After a deluge of dire warnings from Hamas, its mouthpiece, Qatar’s AlJazeera (especially in Arabic), most of the Israeli media, and an array of politicians on the Israeli left, the violent eruption expected to be produced by the festive parading by Israelis of flags near the Damascus Gate turned out to be a non-event. The announcement by Hamas’s Yahya Sinwar and Fatah’s Mahmoud Abbas of yet another “day of rage” failed to ignite either Jerusalem’s Arab residents or Israel’s Arab citizens elsewhere in the country.
The day after stands in sharp contrast to what happened when Israel made two major concessions one month ago—postponing both a civil court matter over ownership and usage of property in Sheikh Jarrakh and the march of the flags on Jerusalem Day, which honors the unification of Jerusalem under the sovereignty of the State of Israel. To these concessions, Hamas responded by firing rockets toward Jerusalem, and some of Israel’s Arab citizens unleashed vicious attacks on their fellow Israeli Jewish citizens over a period of several days (compared to a much smaller number of equally barbaric attacks on Arabs in response). The violence escalated to 11 days of serious fighting in which over 4,000 missiles were launched at Israeli civilian targets.
Israel’s relatively short history is full of evidence that concessions to implacable enemies lead to violence and increased costs in terms of human life and property, while holding firm leads to calm.
One often and regrettably overlooked example is Jordan’s bombardment of west Jerusalem and air bombardment of Netanya in the first two days of the Six Day War. Jordan’s belligerent stand was well-known. A week before the outbreak of war, King Hussein decided to join forces with Egyptian President Nasser, who had by then violated the 1957 armistice agreement by amassing tens of thousands of Egyptian troops on Israel’s southern border and closing the Straits of Tiran to Israeli ships.
Yet when Israel struck preemptively, it did so only against Egypt, conceding to King Hussein the benefit of the doubt. Hussein responded by attacking Israeli military airports and indiscriminately bombarding Israel’s civilian population. Israeli passivity, a form of concession, cost Israeli lives.
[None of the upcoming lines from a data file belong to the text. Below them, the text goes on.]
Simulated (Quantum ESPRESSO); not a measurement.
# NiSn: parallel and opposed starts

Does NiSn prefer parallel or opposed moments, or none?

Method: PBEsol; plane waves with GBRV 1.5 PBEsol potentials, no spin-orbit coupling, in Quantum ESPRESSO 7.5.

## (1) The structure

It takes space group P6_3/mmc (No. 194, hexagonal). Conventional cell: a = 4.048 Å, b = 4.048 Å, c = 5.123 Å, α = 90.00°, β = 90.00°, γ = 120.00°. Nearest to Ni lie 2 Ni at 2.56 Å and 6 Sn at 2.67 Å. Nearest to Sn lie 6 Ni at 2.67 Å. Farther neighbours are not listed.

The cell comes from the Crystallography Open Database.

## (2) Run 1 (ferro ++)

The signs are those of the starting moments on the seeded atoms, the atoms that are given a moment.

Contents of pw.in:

The same mistake was made in the first year of the first intifada, when PM Yitzhak Rabin applied his broken bone policy—ordering Israeli troops to injure violent Palestinian rioters if need be to quell the violence and restore Israeli deterrence. The policy was remarkably successful at reducing casualties among both Israelis and Palestinians. But under pressure from Labor Party liberals, the policy was abandoned. Violence erupted anew at an increased cost to both sides.
Costlier by far was the pattern that characterized the Oslo process in the 1990s. Over a seven-year period, whenever Israel made a concession to the Palestinians, terrorism spiked. Whenever Israel held firm, relative calm prevailed.
Thus, the greatest concessions Israel made in 1994-95—the establishment of the Palestinian Authority and its enlargement to include major towns, such as Nablus and Ramallah—brought vast increases in Palestinian violence, either by spoilers like Hamas and Islamic Jihad or abetted by the PA’s militia, the Fatah Tanzim, with the firm assent of Yasser Arafat (who headed both the PLO and the PA).
So undeniable was this pattern even to the champions of the Oslo process that they coined a phrase to describe the victims of the policy of concessions: “korbanot Hashalom”, or “victims of peace”. This striking phrase has at its root the Biblical term “sacrifice”. The way to peace, these advocates decided, was the shedding of Jewish blood rather than the breaking of Palestinian bones.
Perhaps the most striking example, and certainly the costliest, was the series of concessions PM Ehud Barak made to Arafat at Camp David in the summer of 2000, which, according to then-President Bill Clinton, included custodianship over the Temple Mount. Soon afterward, Arafat launched a terror war against Israel that resulted in over 1,000 Israeli deaths (mostly civilians) over the next four years.
In the past decade and a half, concessions sharply abated relative to the Oslo period, and terrorism fell sharply as well. But the pattern still prevails.
An almost daily reminder of the costs of making concessions stems from a major concession made after the quelling of Arafat’s war against Israel in 2004-5—Israel’s unilateral withdrawal from Gaza in September 2005, in which Israel itself dismantled all Israeli settlements and forcibly removed their inhabitants. For that concession, Israel has paid dearly in four major rounds of conflagration, interspersed with numerous smaller ones, during which Israelis scurry for shelter from the 15,000 missiles launched against its citizenry by Palestinian terrorists in Gaza.
A sizeable percentage of Israel’s Jewish citizens, and an even greater proportion of Israel’s business, media, high-tech, and academic elites, nevertheless deny the reality of this pattern and insist on making concessions.
They are continuously cajoled into thinking that way by liberal elites from continents molded in the religious and cultural belief of turning the other cheek. Those elites overlook the fact that their own willingness to make concessions—to, for example, the murderous Iranian regime—belies their long history of war-making and particularly WWII, the destructiveness of which can be attributed to the concessions European powers made to Nazi Germany’s military build-up and territorial annexations.
Israel is now governed by representatives of this elite. The question is whether new PM Naftali Bennett and PM designate Yair Lapid will be guided by the veracity of the costs of making concessions and the benefits of holding firm, or will impose the inevitable costs of believing that concessions are the answer in a violence-prone Middle East.